DISK VOL-SERIAL NUMBER

7/13/2008

Disk Volume-Serial Number: The original IBM PC included a user provided disk ID on each disk. While useful for identifying disks, this 11 character label is not very satisfactory for many computer purposes. It is not required to be unique. It may well be blank if the user has never set it. It may be changed at any time.

Without a unique ID, inopportune changes of removable disks may not be detected. Many software vendors would like a unique ID that can be used to discourage piracy. At a less analytic level, the Macintosh used a unique disk ID and IBM-Microsoft didn't want to be the only company on the block without one.

In order to provide a unique disk ID, a second, machine generated, ID called a Volume-Serial Number was added to disks. This was done in MSDOS4.0 in 1987 during a short troubled marriage between IBM and Microsoft. The Vol-Ser Number is a 32 bit number generated from the date/time and presented as two four digit Hexadecimal characters e.g. ABAD-1DEA. In the IBM-Microsoft vision, disk copy programs are supposed to ensure that the Volume-Serial number is not replicated. A few programs -- notably DISKCOPY -- actually do assign a new Vol-Ser Number to copies. Many do not.

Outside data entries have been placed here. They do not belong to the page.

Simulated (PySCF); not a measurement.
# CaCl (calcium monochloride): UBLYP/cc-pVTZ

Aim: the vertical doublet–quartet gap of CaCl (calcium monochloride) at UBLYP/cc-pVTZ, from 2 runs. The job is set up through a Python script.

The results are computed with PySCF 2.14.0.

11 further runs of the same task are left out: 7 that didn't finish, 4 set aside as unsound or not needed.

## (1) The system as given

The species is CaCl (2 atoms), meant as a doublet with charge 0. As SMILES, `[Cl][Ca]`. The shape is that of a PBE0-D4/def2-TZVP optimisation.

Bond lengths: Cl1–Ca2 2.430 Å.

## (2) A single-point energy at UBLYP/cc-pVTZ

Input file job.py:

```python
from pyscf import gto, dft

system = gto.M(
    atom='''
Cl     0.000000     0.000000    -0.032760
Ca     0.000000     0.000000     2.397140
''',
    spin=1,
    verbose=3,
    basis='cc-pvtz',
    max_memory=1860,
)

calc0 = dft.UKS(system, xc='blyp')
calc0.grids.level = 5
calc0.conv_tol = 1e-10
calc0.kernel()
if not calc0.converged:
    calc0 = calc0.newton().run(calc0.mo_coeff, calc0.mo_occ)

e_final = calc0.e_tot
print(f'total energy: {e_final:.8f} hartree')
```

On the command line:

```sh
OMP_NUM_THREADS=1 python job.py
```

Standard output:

The Volume Serial number is physically stored in the boot record of Microsoft partitions. It is at byte 27 of FAT12 and FAT16 drives stored in reverse byte order from the presented value. (The disk label follows it). It is at byte 43 of FAT32 boot records. I haven't been able to determine the handling for NTFS where the label can be up to 32 characters, is case sensitive, and allows characters like ? that are illegal in FAT labels. Neither do I know the format for HPFS. Some published methods of altering the Volume-Serial Number are OS specific. They do not always document their limitations.

For those adept at programming, look up INT21 AX=6900 and INT21 AX=6901. These calls also read and set the Volume label

The Volume-Serial number is decidedly a mixed blessing. It is used by some software vendors as a form of copy protection -- the software is "branded" to a specific vol-ser number. This of course causes difficulties when a hard drive must be replaced. In addition, some disks have a vol-ser number of 0000-0000. This is not supposed to happen, but it does and frequently causes problems when encountered by software that is sensitive to the serial number. A more subtle problem is that that the Volume Serial number is a partition identification. It is only a disk identification when the disk has only a single partition.